Remember your first piggy bank? Most of us encountered the concept of saving at a very early age. It may have been a parent, teacher, or family friend who taught you to "save for a rainy day." So what's the difference between saving and investing? In both cases, you're setting aside money for the future, whether it's for a house, a trip, or a college education. The big difference between saving and investing can be summed up in one word: risk.
Remember: Your goals are your guide. Looking for short-term security? Consider saving. Looking for long-term gain? Think about investing. There is a place for both strategies in your financial plan.
Whether you're planning to travel, volunteer, or start a whole new career, retirement can be an opportunity to live your dreams. If you are looking for ways to maximize the money you are saving for retirement, start by investing in an individual retirement account (IRA). An IRA is a way to save for retirement that gives you tax benefits you wouldn't receive if you used a regular account. Tax benefits make the IRA an attractive investment option for workers. IRAs help investors build a strong retirement portfolio in addition to 401(k)s and other employer-sponsored plans. There are two basic types of IRAs: the Traditional IRA and the Roth IRA.
If you've ever "chipped in" for a pizza, a taxi ride, or a birthday gift, then you know the power of pooling your resources. When people pool their resources, they often have access to more than they would on their own.
With a mutual fund, many different investors pool their money to purchase a wide range of stocks, bonds, or money market securities. There is strength in numbers, and mutual funds give investors buying power. Stocks, bonds, or money market securities are purchased by a fund manager, who researches and makes choices about which investments to make.
Mutual funds help investors reduce their risk. Buying shares in a mutual fund gives investors the benefit of being diversified and not putting all of their eggs in one basket. Rather than investing in only one company's stock, the fund manager purchases many different types of investments. Being diversified can help reduce your risk. Of course, diversification cannot assure a profit or protect against loss in a declining market.

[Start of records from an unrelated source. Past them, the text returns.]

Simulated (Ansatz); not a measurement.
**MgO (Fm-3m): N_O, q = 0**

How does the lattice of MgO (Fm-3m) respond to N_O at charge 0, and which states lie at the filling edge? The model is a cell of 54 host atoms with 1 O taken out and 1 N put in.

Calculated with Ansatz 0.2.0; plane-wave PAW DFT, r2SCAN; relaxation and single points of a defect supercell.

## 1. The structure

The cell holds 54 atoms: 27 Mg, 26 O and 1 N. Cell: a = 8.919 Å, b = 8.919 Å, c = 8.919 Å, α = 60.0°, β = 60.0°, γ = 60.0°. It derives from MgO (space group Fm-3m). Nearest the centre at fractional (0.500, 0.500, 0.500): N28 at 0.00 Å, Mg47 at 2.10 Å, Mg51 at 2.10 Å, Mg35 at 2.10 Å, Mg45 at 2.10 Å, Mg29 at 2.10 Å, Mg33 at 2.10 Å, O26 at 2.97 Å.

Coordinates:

If you are new to investing, choosing your investments may seem like a particularly daunting task. A major advantage of deciding to invest in mutual funds is that you don't need to know everything about investing. Your major responsibility is to choose a fund whose investment objective and risk level are appropriate for you.
Investors who purchase stock are trading their money for a piece of ownership (or "equity") in a company. Stock is sold in units called shares. Share prices fluctuate based on supply and demand. When a company is highly profitable, more people want to own a piece of it. The more that people clamor for stock in a particular company, the more the share price increases. When fewer people are interested, the share price goes down.
Once an investor becomes a shareholder (or stockholder) in a company, the investor shares in the company's profits. Some companies pay dividends (a portion of their profits) to their shareholders. Shareholders can also experience profits when the value of the stock increases. Of course, share prices of even the best-managed, most profitable corporations are subject to market risk and fluctuate daily.
Stocks offer investors a way to participate in the long-term growth of the U.S. economy. Over time, stocks offer a higher level of return potential than other less volatile investments.
When you purchase a bond, you become a lender, allowing a corporation or government agency to borrow your money for a specific period of time. In return, the agency pays back what you loaned them (your principal) plus interest. Bonds are known as fixed-income investments, because they earn interest at a specific rate over a predetermined period of time. When the bond "matures" the value is paid to the investor.
What distinguishes bonds from other short-term investments is the length of time the loan remains in effect. Treasury bills and other money market securities mature in a year or less. Bonds have longer-term maturities. Bond prices fluctuate with changes in interest rates, rising when interest rates fall and falling when interest rates rise. The longer the maturity of the bond or bond fund, the more the price will rise or fall in response to a given change in interest rates. Bond prices also respond to changes in creditworthiness of the issuer. Bonds of a company whose finances are deteriorating will probably fall in price as the risk of default (failing to meet required interest and principal payments) increases.
Remember how cheap a movie was when you were a kid? How about a slice of pizza or a stamp? If you remember a time when everyday items cost less than they do today, then you've experienced inflation.
Inflation is the rising costs of goods and services. Why is inflation important? With inflation, tomorrow's $100 bill won't buy as much as today's $100 bill. If inflation averages 3% each year for the next 30 years, $100 worth of groceries will cost almost $250. Does this sound unreal? Just ask one of your older relatives: "What did you pay more for: your first house or your latest car?"
So what can you do? Choose the right asset allocation strategy. Before you decide how to invest, consider your time frame and risk tolerance. Once you've determined how long you'll need to invest and how much fluctuation you can tolerate, you can begin to choose an asset allocation strategy. Your strategy will serve as a blueprint for investing, guiding your decisions about how much of your savings to invest in stocks, bonds, and money market securities.